This is ok and returns a list of illegal files, but it isn't very elegant and it doesn't check for extra directories etc. It will also allow any number of .xml or any other allowed types of files through.

I'm pretty sure there is a better way to do this, before I start to improve on this code.

I am not aware of comparison operators for directories with python, and I would be happy enough to return something like a list of dictionaries that contains the structure of any extra files and folders that have been added to the default directory pattern. Eg.

errors = [{'FolderName':['Naughty.txt','illegal.etc'],{'Disobedience':['Here.txt','AndHere.txt']}]

Answer

I just rewrote your code a little. It can be more elegant with any but it less effective (because it requires checking all ends). I'm not sure that I got correctly your question about error because you gave it in the wrong syntax.

Also, I recommend you to break this code to functions to avoid 5 steps nesting:

from collections import defaultdict

ALLOWED_NAMES = ['_SearchDb_', '_SearchDb_.dbsync']
ALLOWED_ENDS = ['.wcf', '.apf', '.xml', '.abf']
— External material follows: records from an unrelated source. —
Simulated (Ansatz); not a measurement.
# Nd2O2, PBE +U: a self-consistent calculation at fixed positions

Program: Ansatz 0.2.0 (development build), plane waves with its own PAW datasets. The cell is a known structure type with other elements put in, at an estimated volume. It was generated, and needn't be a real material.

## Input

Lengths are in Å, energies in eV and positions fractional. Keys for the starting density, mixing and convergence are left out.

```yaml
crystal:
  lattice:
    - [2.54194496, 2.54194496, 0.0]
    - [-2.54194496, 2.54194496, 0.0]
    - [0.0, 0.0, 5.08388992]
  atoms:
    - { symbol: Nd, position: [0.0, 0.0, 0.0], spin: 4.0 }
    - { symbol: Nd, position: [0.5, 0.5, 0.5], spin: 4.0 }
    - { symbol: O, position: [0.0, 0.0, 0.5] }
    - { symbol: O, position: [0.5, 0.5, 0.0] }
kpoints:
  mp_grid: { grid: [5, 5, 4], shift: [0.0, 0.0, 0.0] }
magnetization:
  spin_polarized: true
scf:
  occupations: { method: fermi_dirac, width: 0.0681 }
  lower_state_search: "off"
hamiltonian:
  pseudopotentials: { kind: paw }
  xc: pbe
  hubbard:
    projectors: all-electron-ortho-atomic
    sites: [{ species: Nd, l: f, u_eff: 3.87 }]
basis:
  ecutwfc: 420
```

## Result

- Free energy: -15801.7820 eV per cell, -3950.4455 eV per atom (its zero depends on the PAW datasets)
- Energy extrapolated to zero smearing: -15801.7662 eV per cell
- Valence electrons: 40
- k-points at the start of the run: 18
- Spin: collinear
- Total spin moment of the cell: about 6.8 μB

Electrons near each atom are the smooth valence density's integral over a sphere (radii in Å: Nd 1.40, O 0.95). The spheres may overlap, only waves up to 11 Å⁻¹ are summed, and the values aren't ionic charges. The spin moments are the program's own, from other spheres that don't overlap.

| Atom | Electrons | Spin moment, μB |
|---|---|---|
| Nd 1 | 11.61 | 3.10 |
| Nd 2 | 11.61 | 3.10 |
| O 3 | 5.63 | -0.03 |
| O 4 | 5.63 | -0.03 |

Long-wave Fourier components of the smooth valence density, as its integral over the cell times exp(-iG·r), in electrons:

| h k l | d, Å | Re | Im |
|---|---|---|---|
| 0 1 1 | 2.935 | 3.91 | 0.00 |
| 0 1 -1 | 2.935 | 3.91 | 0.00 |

def ends_with_any(word, ends):
    for end in ends:
        if word.endswith(end):
            return True
    return False

def is_legal_name(filename, allowed_names, allowed_ends):
    return filename in allowed_names or ends_with_any(f, allowed_ends)

illegal = defaultdict(list)
if IsMachineFormatted(folder): # Function that checks folder is machine folder.
    for dirpath, dirs, files in os.walk(folder):
        for f in files:
            if not is_legal_name(f, ALLOWED_NAMES, ALLOWED_ENDS):
                illegal[dirpath].append(f)